Line (Out) of Control?

06 Jan, 2017    ·   5219

Joy Mitra argues that risks to general stability in the region remain entrenched in the dynamics of the India-Pakistan conflict and that it could lead to an uncontrollable conflict trajectory

The Line of Control (LoC) between India and Pakistan is witnessing a fresh spiral of violence post the Indian “surgical” strikes of 29 September 2016. The spike in violence seems to suggest that the ceasefire agreement of 2003 between the two countries no longer holds water. Some within and outside government circles have begun speaking in terms of ‘war’ and the general impression created is that the agreement has lost its sanctity. This may however be jumping the gun too soon given that the ‘dialogue of violence’ is not happening along the entire stretch of the LoC and there are more conventional threshold levels to be crossed. The risks to general stability in the region, however, remain entrenched in the dynamics of the conflict and could lead to an uncontrollable conflict trajectory.

Sanctity of the 2003 Ceasefire-Agreement
It must be noted that even before the Uri attack and the Indian strike back, certain sectors along the LoC were witnessing higher concentration of violent incidents. Post the Indian strike back the first repercussions were more an increase in the intensity of violence along those sectors and not a general escalation of the conflict along the LoC. Therefore, the ceasefire accords had value until the first spatial threshold was crossed with the attack at the Indian military base close to the Jammu border, which India refers to as the ‘international border’and Pakistan as the ‘working boundary’. This may still not be a general breach of the geographical threshold on the military escalation ladder given that the current spate of violence is still confined to the state of Jammu and Kashmir and ceasefire violations do not necessarily imply a ceasefire breakdown. The intensity of violations may however go up at a certain spatial and temporal location.

Probable Escalation Dynamics
Additionally, while both sides have resorted to heavy artillery and mortar shelling, neither has vertically escalated in terms of introduction of air assets or other platforms. The pattern of attacks clearly demonstrate that military installations are the prime targets. A qualitative threshold can be breached here in terms of the choice of targets. This will lead to a geographical expansion of the threat-perception and spread the Indian security forces thin.

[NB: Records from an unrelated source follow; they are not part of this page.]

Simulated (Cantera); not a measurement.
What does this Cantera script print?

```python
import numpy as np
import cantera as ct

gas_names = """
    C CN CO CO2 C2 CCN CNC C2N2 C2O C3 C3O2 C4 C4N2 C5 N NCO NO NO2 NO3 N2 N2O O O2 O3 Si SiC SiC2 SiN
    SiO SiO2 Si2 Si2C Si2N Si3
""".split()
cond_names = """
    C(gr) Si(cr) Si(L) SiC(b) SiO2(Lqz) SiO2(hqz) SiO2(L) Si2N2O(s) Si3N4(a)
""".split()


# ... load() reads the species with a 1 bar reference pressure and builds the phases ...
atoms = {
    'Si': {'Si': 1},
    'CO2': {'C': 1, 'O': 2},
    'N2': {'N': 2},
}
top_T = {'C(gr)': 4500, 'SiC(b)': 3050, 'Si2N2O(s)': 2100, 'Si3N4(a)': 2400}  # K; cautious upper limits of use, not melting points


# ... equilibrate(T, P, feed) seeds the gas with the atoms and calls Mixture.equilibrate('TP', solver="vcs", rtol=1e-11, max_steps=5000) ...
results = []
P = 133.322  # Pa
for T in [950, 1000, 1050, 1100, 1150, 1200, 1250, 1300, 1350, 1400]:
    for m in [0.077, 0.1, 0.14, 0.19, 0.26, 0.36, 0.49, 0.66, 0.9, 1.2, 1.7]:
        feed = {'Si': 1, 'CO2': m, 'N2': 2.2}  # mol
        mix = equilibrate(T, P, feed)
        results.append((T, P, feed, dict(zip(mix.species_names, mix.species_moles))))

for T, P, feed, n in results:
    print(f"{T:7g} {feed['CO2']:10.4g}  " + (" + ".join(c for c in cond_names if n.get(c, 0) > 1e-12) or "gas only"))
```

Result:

The prospects for any horizontal escalation could entail attacks south into Punjab. Going by the history of previous such episodes, this escalation should not happen. India and Pakistan seem to have systematised a periodic bout of violence along the LoC into their relationship that ebbs and flows conditional on the political milieu associated with it. In 2013, a similar episode of violence saw the ‘Mutually Hurting Stalemate (MHS)’ reached before any spatial escalation.

Subjective Stalemates
It is not necessary for an objective MHS to be realised. The stalemate could be a dynamic normal with both sides not necessarily sustaining equal measure of losses, albeit it is the perception of this normal that matters. MHS can be reached if both sides believe that neither can escalate to victory and a negotiated solution is possible, i.e. both sides perceive the other to be willing to negotiate. Additionally, the victory condition can also be subjective.

At present, the dynamic normal that exists between India and Pakistan may seem like an objective MHS to neutral observers but the rhetoric on the Indian side suggests that it believes it has established escalation dominance. This seems to be part of the victory condition that India has defined: escalation dominance which goes in conjunction with diplomatic efforts to internationally isolate Pakistan. Without going into the merits/demerits of the policy objective, it is reasonable to assume that the politico-military leadership believes it can achieve this victory condition and this translates into unwillingness to consider a negotiated settlement, when a better outcome can be achieved by coercive bargaining.

In Pakistan, public attention is occupied with events in the domestic polity. The civilian arm has made attempts to negotiate, and this option would not have been pursued without blessings from their security establishment. Even if Pakistan believes that the MHS has been reached, it is then left with the choice of preventing India from achieving its victory condition, only by sustaining the conflict long enough to impress upon India that a negotiated outcome is the only way to avoid the loss-loss scenario of a prisoner’s dilemma.

Unpredictable Conflict Trajectory
The Nagrota attack seems to be a demonstration of Pakistan’s intent to continue the mutual hurt if not in the form of a stalemate. This could also be a consequence of increased risk propensity due to loss perception that Pakistan might have because of cumulative losses it has incurred in diplomatic, military and reputational terms. The existence of loss perception can lead to increased propensity to continue the conflict, perhaps even escalate in the sub-conventional domain. Pakistan’s intent to continue the mutual hurt may however have consequences for public perception in India and not necessarily in favour of restraint because public perception is a double-edged sword. A sustained campaign to inflict losses can generate enough vitriol to bind the government to its rhetoric and could lead to uncontrollable consequences. 

In conclusion, periodic bouts of such violence, combined with loss perception in Pakistan and aggressive rhetoric in India despite the existence of an objective MHS, can take a trajectory which may not be in either side's control.